When it comes to educational dysfunction, the Hempstead school district in Nassau County on Long Island is in a class by itself.
For almost 30 years, the district has been failing its students, most of whom are Hispanic and black. During most of that time, a badly divided school board has been at war with itself. Test scores and graduation rates have been among the lowest in the state. School buildings have deteriorated so much that they have closed while children went to school in trailers. And board members have been convicted of theft and fraud.
Still, despite the decades of mismanagement, the State Department of Education has done little beyond issuing threats. Now, amid a new round of infighting and charges of corruption, the education commissioner, MaryEllen Elia, has given the district until Friday to submit a plan for how it will turn itself around. But if the board does not come through with a substantive plan, or does not appear prepared to implement it, it is unclear what steps she and the Legislature are prepared to take.
“It’s a zoo,” said Roger Tilles, who represents Long Island on the State Board of Regents. “I’ve been following it for 13 years and it has not gotten any better.”
The years of failure in Hempstead show how difficult it can be to effect real educational change given the constraints of local school control and the racial and socioeconomic segregation that compounds challenges.

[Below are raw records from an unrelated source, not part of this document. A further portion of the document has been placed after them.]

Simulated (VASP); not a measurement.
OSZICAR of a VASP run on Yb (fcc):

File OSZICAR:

Hempstead has close to 8,000 students. Seventy percent are Hispanic, and many of those are recent immigrants. Nearly 40 percent of students are not proficient in English, and 70 percent come from families who are on some form of public assistance.
Any district with these demographics would face challenges, but Hempstead is unusually troubled. Power on the school board swings back and forth between different factions, whose main interest, according to outside observers, is patronage. Board officials and employees have faced criminal charges — from a board member who stole a principal’s A.T.M. card and withdrew $500, to a high school teacher who is accused of stealing $140,000 worth of computers. There have been accusations of corruption involving contractors and multiple charges of fraud or irregularities in board elections.
Everything is “about controlling jobs and controlling resources,” said Alan J. Singer, a professor of education at Hofstra University. “As a result, all the factions seem to be sacrificing the needs of students.”
Recent months have seen a typical level of turmoil in the district’s leadership, as board members have battled over allegations of campaign improprieties in last May’s election, which led to a shift of power on the board.

Shortly before the election, the old majority had voted 3 to 2 to hire a new superintendent on a four-year contract. Under the previous superintendent, a state audit found that the high school had a longstanding practice of improperly boosting students’ grades from failing to passing to improve the district’s statistics. The new superintendent was Shimon Waronker, a former army intelligence officer who had started several schools in New York City and was a favorite of the former city schools chancellor, Joel I. Klein.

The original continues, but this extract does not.